ICING ON CAKE: Steve Stricker missed three birdie putts in the eight-foot range yesterday. So he decided to remove putting from the equation on No. 18, holing his approach shot from about 75 yards for a birdie and a round of two-under 68.

"What a way to finish," he said. "I played solidly all the way, but I drove it in the edge of the bunker on the last hole. And I tried to hit a hero shot up there to the green and didn't pull it off."

So, trying to get his third shot to within 10 feet for a run at par, Stricker instead saw his lob wedge shot disappear into the cup.

"That was icing on the cake and it gives me a chance going into tomorrow," he said.

Stricker is tied for seventh at 6-over 216 with Jim Furyk and Angel Cabrera, the 36-hole leader who scored a 76 yesterday. They are four shots out of the lead.

"I have an opportunity and that's all I can ask for," Stricker said. "Prior to today, I'd been driving it in the fairway and doing everything right, but not putting the greatest. I put it together today.

"I missed some opportunities when I had little eight-footers for birdies, but I made two other birdies when it looked like I was going to make pars or bogeys. So I guess it all evened out."

Stricker has six top-10 finishes in major championships, including two in previous trips to the Open. He tied for sixth a year ago.

"Tomorrow is about handling nerves," he said. "Tomorrow is going to be tough for everybody, just like any day, but you have the nerve factor thrown in there. So you just have to go out and try to play smart and I can definitely draw on past experience."

GOOD VIBES: Justin Rose will also try to draw on experience today - recent experience.

He tied for fifth at the Masters and, in his last start, lost in a playoff at the BWM PGA Championship on the European Tour.

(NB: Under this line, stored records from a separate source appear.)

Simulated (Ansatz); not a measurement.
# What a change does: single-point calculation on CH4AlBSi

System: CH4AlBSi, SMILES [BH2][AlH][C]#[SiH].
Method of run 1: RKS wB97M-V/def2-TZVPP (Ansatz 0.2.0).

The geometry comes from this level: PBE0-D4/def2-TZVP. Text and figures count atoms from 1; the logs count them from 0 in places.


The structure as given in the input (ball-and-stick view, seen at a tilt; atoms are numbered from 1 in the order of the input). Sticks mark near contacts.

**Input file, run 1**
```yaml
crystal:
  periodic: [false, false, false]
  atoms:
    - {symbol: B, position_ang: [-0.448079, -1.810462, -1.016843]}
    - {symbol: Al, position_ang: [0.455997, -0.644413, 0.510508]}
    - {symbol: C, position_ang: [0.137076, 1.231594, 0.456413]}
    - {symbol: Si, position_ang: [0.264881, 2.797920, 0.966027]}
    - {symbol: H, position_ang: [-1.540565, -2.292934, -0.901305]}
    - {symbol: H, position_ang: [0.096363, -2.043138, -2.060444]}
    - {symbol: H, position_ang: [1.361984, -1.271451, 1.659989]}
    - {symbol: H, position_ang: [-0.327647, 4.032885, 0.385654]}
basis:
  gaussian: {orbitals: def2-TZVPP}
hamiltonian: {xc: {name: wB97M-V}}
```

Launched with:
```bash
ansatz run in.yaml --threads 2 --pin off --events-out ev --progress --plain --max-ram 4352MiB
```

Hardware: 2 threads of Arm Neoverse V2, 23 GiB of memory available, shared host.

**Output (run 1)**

"The last couple big tournaments I've played in I've been in the hunt right down to the wire," said the 26-year-old Rose, who opens play today three shots out of the lead. "Augusta is probably the biggest thing I can draw on. I was one [shot] back playing No. 17. And at the BMW I finished birdie-par-birdie to get into a playoff. Hopefully, I can feed off those good vibes."

BIG HAND: Paul Casey followed his remarkable 66 in the second round with a 2-over 72. He had four birdies yesterday in an up-and-down round.

"You know, I was trying to stay in the present and think about today's round and try to keep it under par," he said. "But it isn't easy. I don't know how many under-par rounds we've had this week, but I think you can count them on one hand. Six? Oh, sorry. Well, maybe there is somebody with six fingers."

NO SLAM: Masters champ Zach Johnson is 16-over par after three rounds at Oakmont, so another bid for the elusive Grand Slam, a sweep of the four major championships, seems to have ended.

"I made one birdie in the first two days," Johnson said. "That wasn't the problem. The thing is I only had maybe two other chances. I guess I haven't been hitting my irons close enough or straight enough. It's just hard out there."

Johnson doubled his birdie total yesterday, but could do no better than a 6-over 76.

"My game has been pretty good," Johnson said. "My biggest headache is just the course setup. I mean, the golf course is the story this week."

QUOTE-UNQUOTE: "If you lose your head out there, I think you're done with. You're going to put up a big number and you've got no chance." - Jeev Milkha Singh.

THE ONESOME: Because an odd number of players, 63, made the cut, Mathew Goggin of Australia teed off first and by himself in yesterday's third round. He shot 74 and completed his round in 2 hours, 57 minutes. He said it wasn't the first time he's gone it alone.

"I've had the honor of being the worst making the cut before," he said.